[AUTOTVM] Why do some deep learning models that can be compiled to NNVM fail for auto-tuning

Hi,

I’m reading the tutorial for auto-tuning and am interested in combining it with compiling deep learning models. It looks like that we can get net and params from various nnvm frontends and then do the auto-tuning as in the tutorial at ease. So I tried a coreml squeezenet 1.1 example (converted from caffe by coremltools; caffe model: https://github.com/DeepScale/SqueezeNet). It can be compiled to nnvm successfully, as the from_coreml tutorial. However, if I change

......
elif name == 'custom':
    import coremltools
    coreml_model = coremltools.models.MLModel('squeezenet.mlmodel')
    net, params = nnvm.frontend.from_coreml(coreml_model)
......
network = 'custom'
......

It reported error:

Traceback (most recent call last):
 File "tune_nnvm_cuda.py", line 262, in <module>
   tune_and_evaluate(tuning_option)
 File "tune_nnvm_cuda.py", line 227, in tune_and_evaluate
   symbols=(nnvm.sym.conv2d,))
 File "/tvm/python/tvm/autotvm/task/nnvm_integration.py", line 248, in extract_from_graph
   nnvm.compiler.build(graph, target=tracing_target, shape=shape, dtype=dtype)
 File "/tvm/nnvm/python/nnvm/compiler/build_module.py", line 305, in build
   graph = graph.apply("GraphCompile")
 File "/tvm/nnvm/python/nnvm/graph.py", line 234, in apply
   check_call(_LIB.NNGraphApplyPasses(self.handle, npass, cpass, ctypes.byref(ghandle)))
 File "/tvm/nnvm/python/nnvm/_base.py", line 75, in check_call
   raise NNVMError(py_str(_LIB.NNGetLastError()))
nnvm._base.NNVMError: [21:51:25] /tvm/nnvm/src/compiler/compile_engine.cc:212: Check failed: out[i].ndim() == out_info[i].ndim() (4 vs. 0) broadcast_add

I don’t understand, if regular compiling and auto-tuning both call nnvm.compiler.build, but with different targets, why does regular compiling succeed and auto-tuning fail? Could anyone explain it? Thanks.

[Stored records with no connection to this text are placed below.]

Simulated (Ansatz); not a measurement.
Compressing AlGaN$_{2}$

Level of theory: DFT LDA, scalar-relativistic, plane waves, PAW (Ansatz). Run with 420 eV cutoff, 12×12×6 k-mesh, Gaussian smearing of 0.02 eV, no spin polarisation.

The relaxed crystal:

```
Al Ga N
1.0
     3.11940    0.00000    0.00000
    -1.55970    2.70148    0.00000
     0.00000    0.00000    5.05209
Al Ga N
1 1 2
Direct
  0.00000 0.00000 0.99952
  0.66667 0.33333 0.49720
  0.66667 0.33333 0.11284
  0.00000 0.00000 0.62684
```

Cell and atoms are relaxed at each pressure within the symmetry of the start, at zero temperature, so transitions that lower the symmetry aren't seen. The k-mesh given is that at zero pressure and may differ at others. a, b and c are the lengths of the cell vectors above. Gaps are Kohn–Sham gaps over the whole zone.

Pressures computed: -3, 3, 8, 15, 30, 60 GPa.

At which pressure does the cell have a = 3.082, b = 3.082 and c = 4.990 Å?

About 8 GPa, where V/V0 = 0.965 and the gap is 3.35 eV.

P.S: I’m not interested in squeezenet 1.1 tuned parameters, just take it as an example because it’s small. I’m interested in compiling and auto-tuning a general deep learning model.

from_coreml tutorial uses cuda target. Task extraction in autotvm uses a customized llvm target.

Maybe @masahi can have some thoughts?

I’ve seen the same error in a different context (when I was rolling my own winograd integration into nnvm). If I remember correctly, the problem is this loop being not executed at all, i.e. shape_vec is corrupted. I have no idea why this is happening with tracing target.

@masahi

I have another error on a different model (caffe -> coreml -> nnvm, compiles to nnvm if no auto tune).

Traceback (most recent call last):
 File "tune_nnvm_cuda.py", line 253, in <module>
   tune_and_evaluate(tuning_option)
 File "tune_nnvm_cuda.py", line 218, in tune_and_evaluate
   symbols=(nnvm.sym.conv2d,))
 File "/tvm/python/tvm/autotvm/task/nnvm_integration.py", line 248, in extract_from_graph
   nnvm.compiler.build(graph, target=tracing_target, shape=shape, dtype=dtype)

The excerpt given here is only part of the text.